New Coffee Shop Owner Advice

Are you thinking about purchasing a coffee shop but are unsure of what to expect?

We asked some of the most successful cafe owners in the UK what to expect/what advice they would give to someone who was just about to embark on their ownership journey. Read on the find out what they had to say.


First off – it’s a lot of work. Do you plan to employ anyone from the get go? If not, you might easily be working 6 days a week with 14 hour days. Secondly, are you passionate about great coffee and understand how to make it?

If you’re just looking for a business to jump into without really caring about the coffee you’re making or don’t have the knowledge, chances are it’s not going to end well. If you’re passionate and knowledgeable then you’ve always got a great chance of being successful.


Everything starts with the coffee but don’t be shy to look for other areas to profit from. I’ve got a cafe and rent a back room out for meetings etc which generates more sales. We’ve also bought a roaster and have a roaring side trade of roasting and selling different coffees.


Be prepared for it to take over your life and ere on the side of caution where past takings are concerned. In the town where I live (population 40,000) I have seen a dozen coffee shops close in five years, but I have also seen a few independent family cafes thrive. We ran our family coffee bar/cafe for over thirty years – it can work if you put the hours in, best wishes and good luck. P.S. beware of all kinds of salespeople who will target you once they see a new owner! Just show them the door!

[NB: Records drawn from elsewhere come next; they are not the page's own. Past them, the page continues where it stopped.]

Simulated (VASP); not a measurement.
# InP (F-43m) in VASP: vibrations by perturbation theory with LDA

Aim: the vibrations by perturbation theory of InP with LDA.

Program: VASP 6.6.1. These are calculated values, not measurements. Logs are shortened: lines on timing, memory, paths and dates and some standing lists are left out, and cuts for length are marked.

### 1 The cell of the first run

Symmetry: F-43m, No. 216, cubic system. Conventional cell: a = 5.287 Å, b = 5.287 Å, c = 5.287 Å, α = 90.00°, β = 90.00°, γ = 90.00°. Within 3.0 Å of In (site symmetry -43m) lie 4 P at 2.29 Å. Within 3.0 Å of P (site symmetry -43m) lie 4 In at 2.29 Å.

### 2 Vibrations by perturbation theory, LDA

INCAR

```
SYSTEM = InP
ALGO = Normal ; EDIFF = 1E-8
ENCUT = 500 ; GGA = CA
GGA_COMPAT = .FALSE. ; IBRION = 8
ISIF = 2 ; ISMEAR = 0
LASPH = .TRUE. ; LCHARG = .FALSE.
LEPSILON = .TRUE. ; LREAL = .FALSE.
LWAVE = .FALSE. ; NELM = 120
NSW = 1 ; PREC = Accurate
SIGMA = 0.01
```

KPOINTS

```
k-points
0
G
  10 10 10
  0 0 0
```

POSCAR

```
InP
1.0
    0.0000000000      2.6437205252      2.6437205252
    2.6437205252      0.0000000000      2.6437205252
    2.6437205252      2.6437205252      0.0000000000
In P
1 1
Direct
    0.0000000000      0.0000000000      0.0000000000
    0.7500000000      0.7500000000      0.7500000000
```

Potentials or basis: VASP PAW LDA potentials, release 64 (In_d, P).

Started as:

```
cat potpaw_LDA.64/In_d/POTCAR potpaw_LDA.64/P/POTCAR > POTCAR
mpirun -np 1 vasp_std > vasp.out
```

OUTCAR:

We roast coffee down in Swanage, Dorset. Lots of cafes. Lots of rubbish coffee! Make sure you serve quality, locally roasted coffee, involve the community, be environmentally aware and use social media to build a following!


We run a cafe and have recently gone into making sandwiches and cakes etc – that is what takes up even more time and makes it harder work. More income, but early mornings and lots of supplies needed so learn to walk before you can run. Get the coffee nailed down first and then expand your offerings afterwards unless you can find a cheap supplier of fresh food right away.


I have owned a coffee shop for over 20 years. Be prepared to work harder than you ever have in your life. My husband is a builder by trade and says he finds it harder working in the shop. The upside is I enjoy working everyday so if you’re passionate about coffee and have the initial funding, why not?


Before retiring, we had a small cafe that was turning over around £80k – at that level it’s more of a lifestyle business than anything else but that doesn’t mean it can’t be a fun way of life. It’s a very rewarding business, especially if you love coffee!


I’ve ran coffee shops for years – I currently run 4 stores alongside managing wholesale too. If I were just starting a coffee shop, I’d look at the potential turnover and see if it’s achievable for the business to grow in the location you plan to buy in.

For example, are there lots of competitors already based there? Can you offer a USP for them to choose you instead of your competitors? If there aren’t many coffee shops around, ask why? Lots of research is needed in my opinion but if you get it right, it might be the best thing you ever do.


If you’re looking to make lots of money – be prepared for the work. For the sort of money where you’re going to be living comfortably, two people can’t do it alone! It will take over your time, I love it it’s fun but it’s hard work! I bake everything myself, the shopping is a drag though…you will never work so hard but if you enjoy it you will make a good living.


Our coffee shop stocks a variety of beans that are ground and used in front of the customer. We also have big signs on the wall discussing flavour, provenance etc. For us, and hopefully our customers it really adds to the coffee experience. One other thing – maybe sound proof the grinders!


I own a coffee company as well as a roastery and let me tell you – retail is completely different. Be prepared for it to consume your entire life. Including weekends and such like. The MOST important thing is good coffee. The rest is just toppings on the cake.


If there’s one thing you can take away from this advice it’s too be prepared for the hard work! Owning a coffee shop is hard work and time consuming. Bear in mind that if you’re the owner, chances are you’re going to be in charge of everything at the very start. If that doesn’t phase you and you have a genuine passion for making great coffee then the pros might just outweigh the cons (the money will probably help!)

Many thanks to our contributors for their insightful and helpful advice!